The Ash is the last of the Irish native trees to get its new leaves each year – generally not arriving until May. I am lucky enough to have three and a half Ash trees in the ditch that forms two sides of my back garden. The “half tree” is now eight years old and I enjoy watching it grow each year and keeping the ivy from climbing its slender trunk.
The Ash has quite slender leaves, aligned in pairs on opposite sides of the stem. As a deciduous tree, it loses its leaves in autumn, although it is one of the more easily recognisable trees in winter when bare. This is thanks to the large black buds it develops during this season.
In Ireland, the Ash grows to around 25 to 30 metres and can have a width of some 20 metres. Of course, its wood, strong and flexible, is used to make hurls (although the wood is now mostly imported from The Baltic States).
Filed under: Thursday Trees | Tagged: Ash, trees






Nice to get an education in the Irish trees. I found you while googling sitka spruce, one of our natives here in the Pacific Northwest of North America. Does it like the Emerald Isle?
Hi Dan,
Conifers, such as Sitka Spruce, Norway Spruce, Douglas Fir and Lodgepole Pine are not native to Ireland, but very heavily planted by the state-owned commercial forestry company.
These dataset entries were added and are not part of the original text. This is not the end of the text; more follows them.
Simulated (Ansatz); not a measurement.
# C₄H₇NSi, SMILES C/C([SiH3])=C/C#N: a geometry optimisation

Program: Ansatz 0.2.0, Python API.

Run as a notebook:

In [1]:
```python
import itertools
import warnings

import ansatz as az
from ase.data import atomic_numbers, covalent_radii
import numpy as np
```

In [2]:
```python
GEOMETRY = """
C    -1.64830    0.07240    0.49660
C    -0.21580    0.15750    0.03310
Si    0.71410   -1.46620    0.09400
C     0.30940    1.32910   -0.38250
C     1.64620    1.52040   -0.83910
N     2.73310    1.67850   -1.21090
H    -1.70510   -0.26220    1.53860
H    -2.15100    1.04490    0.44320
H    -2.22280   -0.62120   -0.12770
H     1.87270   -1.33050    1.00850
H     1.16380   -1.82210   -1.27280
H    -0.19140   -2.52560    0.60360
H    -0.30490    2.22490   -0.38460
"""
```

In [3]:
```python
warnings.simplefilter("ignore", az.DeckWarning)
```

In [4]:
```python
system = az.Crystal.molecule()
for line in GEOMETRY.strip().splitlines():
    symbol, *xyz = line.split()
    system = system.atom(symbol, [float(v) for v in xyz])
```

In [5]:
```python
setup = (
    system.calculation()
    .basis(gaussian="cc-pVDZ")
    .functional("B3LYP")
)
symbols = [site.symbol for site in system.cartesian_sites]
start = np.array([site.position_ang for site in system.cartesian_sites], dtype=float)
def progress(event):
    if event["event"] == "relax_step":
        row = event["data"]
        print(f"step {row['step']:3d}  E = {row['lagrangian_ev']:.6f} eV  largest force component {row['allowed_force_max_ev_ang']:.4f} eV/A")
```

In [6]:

Ireland’s only native conifers are the Scots Pine and Yew (plus Juniper, if you like to consider it a ‘tree’).
Early Irish governments decided that land suitable for agricultural production should not be planted with trees. The only lands available for forestry, therefore, were bogs and marginal uplands, where, due to acidity, only conifers could thrive.
Non-native conifers are very much unloved by the Irish people, who would much prefer to see far more Oak, Ash and so on.